You would take it for granted that every organisation dealing primarily and directly with the public, and as well professing commitment to customer care would be easily reachable by its clients through publicised contact lines. But that isn’t what you get with the National Identity Management Commission (NIMC) despite that it is currently a cynosure, courtesy of ongoing registration for the National Identification Number (NIN) by members of the public and with the deadline set by government for linkage of the NIN with phone numbers by telecoms subscribers only just extended again to the end of 2021.
In posturing as an easily accessible public agency, NIMC on its web page outlined a painstaking customer care interface procedure that in reality could well be a ruse, because if you cared to explore the procedure – as of today, at least – you would hit a stone wall and won’t be near getting through to the commission with enquiries, requests and complaints as it touted. This procedure, said to be presided over by NIMC’s customer care unit, involves four channels of interface with the agency namely email, phone call, direct interface with customer care officers and the social media. But none of these channels is in practical terms available.
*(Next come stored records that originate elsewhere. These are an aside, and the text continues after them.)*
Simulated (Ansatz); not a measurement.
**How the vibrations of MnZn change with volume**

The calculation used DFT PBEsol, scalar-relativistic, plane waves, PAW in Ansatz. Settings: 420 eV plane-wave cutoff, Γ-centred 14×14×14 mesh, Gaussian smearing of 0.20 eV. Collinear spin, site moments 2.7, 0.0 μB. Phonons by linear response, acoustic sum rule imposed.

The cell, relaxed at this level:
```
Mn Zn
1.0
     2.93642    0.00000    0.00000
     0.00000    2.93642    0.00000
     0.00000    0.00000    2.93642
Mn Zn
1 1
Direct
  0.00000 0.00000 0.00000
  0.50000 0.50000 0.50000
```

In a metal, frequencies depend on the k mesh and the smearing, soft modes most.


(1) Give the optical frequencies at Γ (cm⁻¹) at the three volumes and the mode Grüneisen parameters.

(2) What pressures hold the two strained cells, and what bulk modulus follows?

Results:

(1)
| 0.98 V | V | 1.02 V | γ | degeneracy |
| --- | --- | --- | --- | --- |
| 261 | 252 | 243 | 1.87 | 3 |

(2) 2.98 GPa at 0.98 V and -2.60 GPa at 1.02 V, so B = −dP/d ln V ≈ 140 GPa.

The commission touts a general contact line beginning with 0700 that, whenever you call in, perpetually relays a recorded message notifying you all agents are busy and you should rather send a message to 100, which is a bottomless voicemail pit to which you send messages and never get acknowledgement, much less actioned response. There are three other lines being paraded, all beginning with 0815, but calls to these lines get dropped preemptively and never connect. In pretention of keen customer responsiveness, the commission even touts an escalation path where issues not resolved at lower levels could be taken up to the Manager, Customercare and still further to the Principal Manager, but both officials’ phone lines are perpetually ‘not available’ when you call. Meanwhile, other touted contact channels are no better. Mails sent into customercare@nimc.gov.ng as well as servicom@nimc.gov.ng either bounce back or go into ‘God-knows-where’ because there is no automated acknowledgement pending necessary action as is customary in modern communication, and neither eventual response by the agency to issues raised.
NIMC not only boasts 24-hour service with its contact channels, it touts a response time of within 24 hours, resolution time at first level support within 24 hours, and resolution time at second level support within five working days. But try any of those channels now and you’ll get neither response nor resolution for ever. For an agency under the new age Federal Ministry of Communications and Digital Economy, NIMC’s inaccessibility is grossly antediluvian.